Perhaps the most pernicious influence on economic policymaking in recent years is now on the verge of exiting the present government. If Mamata Banerjee and her cohorts leave the United Progressive Alliance (UPA), the result will be a more rational coalition. There is no doubt that other alliance “partners” will demand their pound of flesh. A careful evaluation of costs, however, will reveal that whimsical obstruction of policy and blackmail at the drop of a hat are more expensive than paying off parties that provide outside support to the government. The latter option will smooth the path for policy continuity.
Having said that, it is important to trace the roots of the present mess. It is not that Banerjee discovered bad economics overnight. She was for long a member of the National Democratic Alliance government that raised fuel prices a record number of times and engaged in liberal economic policies to an extent the UPA can only dream of. Two factors have been at play. One, the UPA itself unleashed the floodgates for populist politics that led to ruinous economic policies. Two, Banerjee is competing in a politically very tough state. She is competing on the Left’s political terrain and has to outdo it in populism. The results are for the country to see.

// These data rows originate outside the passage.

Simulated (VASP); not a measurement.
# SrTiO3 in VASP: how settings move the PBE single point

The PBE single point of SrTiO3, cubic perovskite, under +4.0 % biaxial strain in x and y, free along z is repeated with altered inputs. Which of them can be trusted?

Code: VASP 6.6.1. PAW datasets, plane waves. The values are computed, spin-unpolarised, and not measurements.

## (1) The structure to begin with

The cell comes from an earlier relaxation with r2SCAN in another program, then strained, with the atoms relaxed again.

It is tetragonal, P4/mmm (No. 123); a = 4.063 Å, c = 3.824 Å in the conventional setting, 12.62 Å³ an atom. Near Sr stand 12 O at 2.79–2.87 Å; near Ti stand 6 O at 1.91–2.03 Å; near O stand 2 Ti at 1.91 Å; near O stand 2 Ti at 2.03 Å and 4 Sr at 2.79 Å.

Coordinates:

The result has been the setting of a template that is hard to dismantle. If today, the Manmohan Singh government has re-discovered the virtues of fiscal prudence and pro-growth policies, that does not mean other political parties will follow suit. If anything, they remember the UPA’s win in the 2009 general election was due to a populist binge. They have imbibed the right political lesson. There is no need for them to learn the right economics: after all, a majority of India’s political parties are territorial creatures and have no need to develop a national perspective. It is this pernicious legacy that haunts Singh as he takes corrective steps.
Tactically, it would have been better if these decisions had been taken 12-18 months earlier. At that point, no party would have dreamt of facing the electorate. Today, the Samajwadi Party and Banerjee’s outfit can compute the costs and benefits of elections now or in the months ahead. Even if the Singh government manages to survive, these calculations will remain fixed in the minds of these parties. Irrespective of the sweets the UPA now distributes, these parties will try to game the election schedule now.